I was sitting at the dinner table last night, trying to overcome the pain of my mind that was trying to ruthlessly drown me in its monstrous sea of darkness, although I couldn't think of one thing that was bad enough to keep me under. As I tried to put a label on the dark thoughts, in an attempt to unravel them and set them free, they became stronger, and I was overwhelmed with confusion.
My littlest one said, "Mommy, what's wrong?"
Usually they pay little attention to me at the table, busy playing or fighting, so, I was very surprised that they even noticed me, let alone sensed that anything was wrong. I displayed no outward sadness, at least not more than usual.
I said, "Oh, nothing, my mind is a little crazy right now, trying to make me feel that everything is wrong, even though I can't find anything that is wrong--it's keeping me from seeing what is right in front of me."
My little one came over to me and sat on my lap and gave me a hug, at the same time my oldest said, "So, mommy, what do you like to do?"
"What do you mean?" I said.
"Maybe you could do something that you like, so your mind won't catch you."
I was flooded with love as I realized that they were helping me.
Through my overwhelming gratitude, I smiled and hugged my littlest, and said, "I love snuggling with my girls."

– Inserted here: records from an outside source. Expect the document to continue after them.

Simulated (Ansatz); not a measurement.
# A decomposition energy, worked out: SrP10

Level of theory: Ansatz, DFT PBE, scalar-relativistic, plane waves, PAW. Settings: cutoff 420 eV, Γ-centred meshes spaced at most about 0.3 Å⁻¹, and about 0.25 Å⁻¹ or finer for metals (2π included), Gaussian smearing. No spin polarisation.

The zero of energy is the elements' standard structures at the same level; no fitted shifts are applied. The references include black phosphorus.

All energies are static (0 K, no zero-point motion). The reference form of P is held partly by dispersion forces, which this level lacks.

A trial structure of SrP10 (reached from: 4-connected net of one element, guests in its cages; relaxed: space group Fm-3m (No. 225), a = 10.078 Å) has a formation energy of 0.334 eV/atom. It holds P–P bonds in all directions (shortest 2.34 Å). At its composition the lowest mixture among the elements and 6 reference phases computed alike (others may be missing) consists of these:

"Then do that." My oldest said. "You should do that so you'll feel better." My youngest pressed her cheek against mine and put her arms around me.
"Thank you." I said, humbled by their reaching out to me, and with such wisdom. I wonder if they understood what a gift they had been for me in that moment. Never in a million years could I have predicted that my little ones, who make me crazy much of the time, would be the ones to reach out with such love and knowingness about the heart of things.
They are listening.
They are hearing me.
I am hearing myself, and my life is changing.
The universe gives back, and I know that the balance of my life has shifted. I know that because of this work of the heart that the course of my life is one where the peaceful moments will outnumber the dark ones--and always the way back will be given to me, in the moment, if I choose to notice it, perhaps even out of the beautiful mouth of babes.
I give thanks for these little ones that have come to me with more wisdom, and with more purpose than I could ever imagine. May I always see the miracle of love that appears before me, extending itself to me, without any strings attached. May I be always willing to receive it.
May you, dear one who reads this, find the same beautiful love given so freely to you, that asks nothing more of you than that you open and receive it. May you see your infinite worth in this gift, and may you find in it boundless love to give.
ps. Happy Birthday, Mom! I love you!